Numerical models bypass the above-mentioned time constraint by simulating the model over time using a time-stepping method. This method allows for the simulation of increasingly complicated scenarios, particularly those involving scheduling, mobility models, and heterogeneous infrastructure and applications.

Using the same example above, we develop a numerical alternative to model the throughput q of a network connection (Wiesner et al., 2021). A network simulator might, for instance, deliver packets of size s\ following a random distribution D with a probability of p. The throughput is determined by executing this simulation for time t and then calculating the total number of transmitted bits.

It should be emphasized that p was a real number between 0\ and\ 1 in the analytical model, whereas, in the numerical one, it is a real probability that a package will be delivered. As a result, the numerical model includes randomness. Similarly, D is a random distribution as well, which in this scope, is typically a Poisson distribution. To minimize the impact of randomness, sensitive simulations should be performed many times and their output aggregated, as opposed to analytical models that, although more abstract, always produce accurate results. This situation also demonstrates another drawback of numerical models: Their outcome is more difficult to evaluate. Furthermore, at least within the context of network simulations, numerical model execution can be time-consuming, while analytical ones are typically quite quick.

Numerical models can be classified into three types: continuous, discrete event, and discrete rate. It is essential to choose the right one that suits the simulated system. This decision may be made using the real process. These types are explored in more detail below:

Continuous Simulation

As the term implies, continuous simulation is suitable for systems whose states change continuously over time. It indicates that time intervals are predefined and identical. This sort of modeling employs an approximation approach that entails taking small intervals to detect changes in processes. As an example, consider the volume of a liquid in a tank. We observe the changes in the state during the process at short time intervals; the shorter these intervals, the precise the result since the approximation is more exact. It does, however, make the simulation run slower and take longer.

Discrete Event Simulation

Discrete event simulation (DES) utilizes a queue of events that occur at a certain time. These events are handled chronologically, and every processed event may lead to the addition of new ones to that queue. It is assumed that the system does not change the state between successive occurrences. Hence, the simulation can go straight from one event to another. This enables it to run at a quicker rate than in real-time. When there are no more events in the queue or a preset time limit is achieved, the simulation terminates. While a DES grows approximately linearly with the number of events, it is notoriously difficult to parallelize owing to its sequential nature (Svorobej et al., 2019).

Discrete Rate Simulation

Because it incorporates the characteristics of the preceding two simulation approaches, discrete rate simulation is considered a hybrid kind of simulation. It represents flows in the same way that a continuous model does, but it only updates values in response to an event, like a DES. Continuous and discrete rate models both adhere to the First In First Out (FIFO) principle (Krahl, 2009). Time intervals, on the other hand, are event-dependent. This time-based distinction is depicted in Figure ‎1.7. In this figure, discrete event, and discrete rate simulation both exhibit variable time intervals, but their distinction derives from the process types on which they concentrate their attention.

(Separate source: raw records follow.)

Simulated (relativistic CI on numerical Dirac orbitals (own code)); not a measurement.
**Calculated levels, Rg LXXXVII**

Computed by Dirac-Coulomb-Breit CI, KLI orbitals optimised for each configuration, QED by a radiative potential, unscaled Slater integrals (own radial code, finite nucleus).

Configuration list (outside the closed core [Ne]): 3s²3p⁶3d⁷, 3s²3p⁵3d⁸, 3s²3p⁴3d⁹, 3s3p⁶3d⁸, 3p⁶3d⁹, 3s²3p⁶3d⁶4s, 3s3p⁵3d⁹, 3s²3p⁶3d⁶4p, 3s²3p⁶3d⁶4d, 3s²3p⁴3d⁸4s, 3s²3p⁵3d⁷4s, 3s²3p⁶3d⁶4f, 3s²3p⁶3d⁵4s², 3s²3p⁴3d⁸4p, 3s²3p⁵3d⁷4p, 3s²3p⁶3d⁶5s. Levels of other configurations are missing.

Figure ‎1.7 Types of modeling

1.3.7 Discussion

Through the previous sections, we have been able to explore simulation concepts and approaches. As previously mentioned, it is essential to choose the proper modeling type based on the real system before beginning the simulation. While analytical models provide a high degree of abstraction, making them well-suited for large-scale experiments, they are unable to model edge computing environments for a variety of reasons. First, modeling an application scheduler in a meaningful manner using just analytical models is difficult since it responds to a specific state and state changes in the infrastructure. Additionally, it is far from being easy to model heterogeneous infrastructures. This is why the existing edge computing analytical models presented later in Section ‎2.3.3 are oversimplified and make many assumptions, such as an even distribution of devices and virtual machines and ignoring mobility. In contrast, this is where numerical models, particularly DES, shine.

Despite the fact that analytical models also simulate the modeled environment throughout their execution, numerical models are often referred to as "simulators". This dissertation adheres to the following convention: The term "simulator" is used only to refer to numerical models. Indeed, the simulators discussed in Sections ‎2.3.1 and ‎2.3.2 are built on a DES, and there are reasons for that. The major distinction between DES and continuous simulation is the time dimension. In a DES, time varies from event to event, and the intervals may be uneven. The state of a system in a DES will only change when an event occurs, and it is by no means directly influenced by time. An edge computing system may be a suitable example of a discrete event approach. The system state only changes when the computation is offloaded, which can happen at any given period of time. Here, the offloading of workload represents the events. In such a scenario, DES may as well be utilized for optimization. It can allow lowering cost and time, satisfying the QoS, solving tasks scheduling problems, improving resources utilization, and so on.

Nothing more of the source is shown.